Introduction
This article describes how to output data from SQL Server as a JSON string. It follows the path laid out by Phil Factor at https://www.simple-talk.com/sql/t-sql-programming/producing-json-documents-from-sql-server-queries-via-tsql but going for a different (and I believe simpler) approach.
Background
In SQL Server conversion from SQL to XML is straight forward, as is directly supported by SQL Server. However going to JSON is a different problem, as there is no direct JSON support, the only option left is to produce a NVARCHAR with the desired data.
Getting a simple (without nested object) JSON object from a XML node is quite easy, just throw in the Xml Data Type methods: local-name()
, text()
, do some type conversions and escaping, concatenate everything into a NVARCHAR
and you are done. However for nested objects it gets a little trickier, as the issue of when to stop concatenating becomes determinant.

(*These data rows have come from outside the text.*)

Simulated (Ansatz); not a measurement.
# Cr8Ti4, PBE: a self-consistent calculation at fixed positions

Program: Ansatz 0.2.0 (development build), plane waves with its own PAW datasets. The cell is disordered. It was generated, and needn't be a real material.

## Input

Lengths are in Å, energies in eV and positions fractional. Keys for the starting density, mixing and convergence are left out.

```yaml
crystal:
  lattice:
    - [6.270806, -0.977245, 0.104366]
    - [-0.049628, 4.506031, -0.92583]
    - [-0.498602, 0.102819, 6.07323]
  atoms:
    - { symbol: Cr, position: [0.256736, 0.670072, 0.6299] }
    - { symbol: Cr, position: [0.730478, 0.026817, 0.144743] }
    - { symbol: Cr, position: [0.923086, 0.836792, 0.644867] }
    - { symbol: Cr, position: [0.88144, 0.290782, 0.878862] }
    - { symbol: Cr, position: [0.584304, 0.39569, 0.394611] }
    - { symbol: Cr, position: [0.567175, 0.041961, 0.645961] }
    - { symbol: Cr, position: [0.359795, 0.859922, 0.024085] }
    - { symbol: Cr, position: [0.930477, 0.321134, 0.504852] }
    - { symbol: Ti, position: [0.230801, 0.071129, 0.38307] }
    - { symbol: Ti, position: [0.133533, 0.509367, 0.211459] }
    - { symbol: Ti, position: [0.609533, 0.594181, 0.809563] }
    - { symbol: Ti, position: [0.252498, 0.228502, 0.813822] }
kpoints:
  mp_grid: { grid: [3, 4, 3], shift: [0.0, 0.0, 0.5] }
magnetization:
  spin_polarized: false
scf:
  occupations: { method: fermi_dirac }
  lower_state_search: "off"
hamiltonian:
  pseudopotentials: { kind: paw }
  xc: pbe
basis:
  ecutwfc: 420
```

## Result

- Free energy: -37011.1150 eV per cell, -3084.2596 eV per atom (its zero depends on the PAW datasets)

When to stop concatenating depends on where you started concatenating. If you started on the root node then you should stop when you get into a leaf node. Alternatively if you started on the leaf nodes, then you must stop when you get to the root node.
Phil’s proposal follows this later direction, it parses the XML, builds a hierarchy table, identifies leaf nodes, converts them into JSON strings, then their parents, then the parents or their parents,… and keep on until you get to the root node. This is a generic solution using a bottom-up approach. In real world situations, probably the XML parsing can be omitted as the hierarchy table can be populated more efficiently by using SQL or XPath queries.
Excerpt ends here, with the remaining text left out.